New lab equipment is awesome. But it often takes weeks of carefully crafting a grant application, months of tortuous waiting for approval and then even more months of waiting for delivery. Once it arrives it’s almost like a dream coming true, a sublime moment of joy at have a new piece of kit to play with, one that will finally solve that insolvable problem.
Or maybe that’s just me….
But even if you don’t feel quite as strongly as me, I don’t know many scientists who don’t relish the idea of getting new kit. Last week for example, my long awaited 3D printer arrived, a bit of kit that will act as the linch pin in my current project. Its arrival not only reminded me how much I love getting new stuff but also what a huge pain it can be, and the problems that come with new kit.
1. You need to find space for it
Labs are like goldfish, they grow to the size of the environment . For example, say you move into a new lab with just a single box of lab equipment and 3 large lab benches to use, then within a month I guarantee that you’ll be doing experiments in the sink because everywhere else is covered in experiments. I’m exaggerating a little (no-one gets 3 large lab benches to themselves!) but suffice to say that it’s rare to find any lab that has free space.

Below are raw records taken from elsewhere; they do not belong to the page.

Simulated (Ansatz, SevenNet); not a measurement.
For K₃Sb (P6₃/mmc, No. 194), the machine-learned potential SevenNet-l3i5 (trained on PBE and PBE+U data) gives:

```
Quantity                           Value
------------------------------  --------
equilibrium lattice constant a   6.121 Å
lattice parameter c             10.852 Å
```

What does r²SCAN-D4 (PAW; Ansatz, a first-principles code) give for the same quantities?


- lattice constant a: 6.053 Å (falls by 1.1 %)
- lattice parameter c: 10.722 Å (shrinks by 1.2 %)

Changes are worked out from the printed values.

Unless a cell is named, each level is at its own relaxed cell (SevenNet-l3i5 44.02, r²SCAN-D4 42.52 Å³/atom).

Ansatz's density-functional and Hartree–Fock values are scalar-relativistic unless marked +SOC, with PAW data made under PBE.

What this means for your new kit is that you need to clear out one of your historically treasured experiments to make room for your Killomatic-5000. What inevitably happens is that new equipment forces you to pack up into storage another bit of kit. Our department for example, has entire rooms full of kit that is still good but were sadly stored in favour of a new toy.
I had this problem with my 3D printer and resolved it by shipping some of my kit off to another lab for a while, which had the benefit of freeing up space and making sure none of my equipment was wasted (also I’ve seen Toy Story 3 and I’m pretty sure I’d be in tears if I had to put kit into storage instead of giving it to a new family).
2. Turning it on is never simple
Once you’ve found space for your new science defining kit, the next problem is actually using it. In my experience, manuals for scientific equipment are more vaguely phrased suggestions than something you can accurately follow. Better yet, I’ve never read a manual that actually matches the kit I have in front of me – there have always been tweaks or upgrades that are not included. The worst part of all this is that most of this equipment is highly specialist, hard to fix and very expensive, one wrong move is likely to reduce your precious toy to rubble, or in some cases reduce nearby equipment, people, or buildings to rubble.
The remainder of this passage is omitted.